By Proposition 6, the following population is a rest point surrounded by closed orbits:

Getters: (B, R) and (M, Φ

^{M}) Population shares: $b=1-\frac{e+\epsilon +\tau}{ke},\text{\hspace{0.17em}\hspace{0.17em}}m=\frac{e+\epsilon +\tau}{ke}$Workers: (O, A) and (T, R) Population shares: $o=\frac{\mu}{e},\text{\hspace{0.17em}\hspace{0.17em}}t=1-\frac{\mu}{e}$ provided $\mu <\frac{e\epsilon}{e+\epsilon}$ and $\tau <e(k-1)-\epsilon $

Table 2 gives a numerical example comparing economic performance in the monomorphic population and at the bimorphic rest point. In the monomorphic equilibrium getters do not invest anything and the workers earn nothing. At the bimorphic rest point, blind getters believe that workers are committed to repay with interest and invest everything. Some of them are betrayed by act-rational workers. However, investment occurs in most dyads, the only exception being dyads in which a getter with mindsight is paired with an opaque act-rational worker. Mindsight and transparency serve to increase the average product but also allocate most of the gains to the workers. However, average fitness of both getters and workers is higher at the bimorphic rest point than in the monomorphic population.

This case shows that mindsight, transparency and rule-rationality can be critical for trust, can make all players better off on average, and may exist in evolved populations. Unlike in the Ultimatum Game, mindsight and transparency are incentive-compatible for all: It can be said that workers want to show their decision logic and getters want to see it. However, since mindsight is costly, a fraction of getters evolves to free-ride without mindsight. Such blind trusting getters in turn create a niche for opaque act-rational workers, who evolve to prey on them. However, as the numerical example in Table 2 shows, distrust, betrayal, opaqueness and act-rationality can all be very rare even if only a minority of the getters have mindsight.

## 5. Conclusions

We studied the decision logics and the capabilities for showing and observing them which may evolve among randomly paired agents subject to selection based on their performance in a strategic interaction. We found that if mindsight and transparency are costly and optional, then the only evolutionarily stable monomorphic population consists of agents which are blind, opaque, and act-rational. We also showed that blind leaders and opaque responders cannot go extinct and opaque responders must be act-rational.

These results cast doubt on the robustness of the rule-rational preferences found in equilibria of evolution of preferences models that assume costless and obligatory mindsight and transparency (e.g., [7]). However, our analysis does not rule out the evolution of mindsight, transparency, and rule-rationality. Rather, we show that mindsight, transparency, and rule-rationality may be found in a significant but fluctuating share of the population. In such populations, blind leaders assume every responder is rule-rational and leaders with mindsight assume that opaque responders are act-rational. Thus, our analysis exposes a middle ground between the rule-rationality predicted by evolution of preferences models and act-rationality presumed by standard game models.

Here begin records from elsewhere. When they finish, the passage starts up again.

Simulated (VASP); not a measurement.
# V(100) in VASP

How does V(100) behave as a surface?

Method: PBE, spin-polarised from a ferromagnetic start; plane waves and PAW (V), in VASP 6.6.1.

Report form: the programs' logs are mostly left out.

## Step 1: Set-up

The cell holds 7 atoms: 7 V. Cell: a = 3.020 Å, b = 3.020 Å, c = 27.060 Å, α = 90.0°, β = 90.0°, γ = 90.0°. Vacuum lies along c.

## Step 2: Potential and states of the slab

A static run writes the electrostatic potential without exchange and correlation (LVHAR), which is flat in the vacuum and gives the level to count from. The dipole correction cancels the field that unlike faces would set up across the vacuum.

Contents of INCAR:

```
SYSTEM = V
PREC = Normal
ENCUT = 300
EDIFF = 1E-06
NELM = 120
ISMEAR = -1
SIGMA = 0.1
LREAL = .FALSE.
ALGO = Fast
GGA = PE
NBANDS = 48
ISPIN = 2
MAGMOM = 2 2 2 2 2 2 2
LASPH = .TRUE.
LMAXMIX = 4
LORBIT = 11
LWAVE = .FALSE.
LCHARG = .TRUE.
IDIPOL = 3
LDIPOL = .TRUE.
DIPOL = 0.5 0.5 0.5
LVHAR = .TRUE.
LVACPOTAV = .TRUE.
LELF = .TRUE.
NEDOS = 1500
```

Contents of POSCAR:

We applied our general findings to two specific contexts: Ultimatum Game and Trust Game. In both games, mindsight, transparency, and rule-rationality serve to allocate most of the surplus to responders. Given the zero-sum nature of the Ultimatum Game, mindsight does not engender new value and leaders are better off in the equilibrium without mindsight. However, in the Trust Game, both leaders and responders earn more in populations with mindsight and mindsight, transparency, and rule-rationality are essential for enabling the investment that generates the new value.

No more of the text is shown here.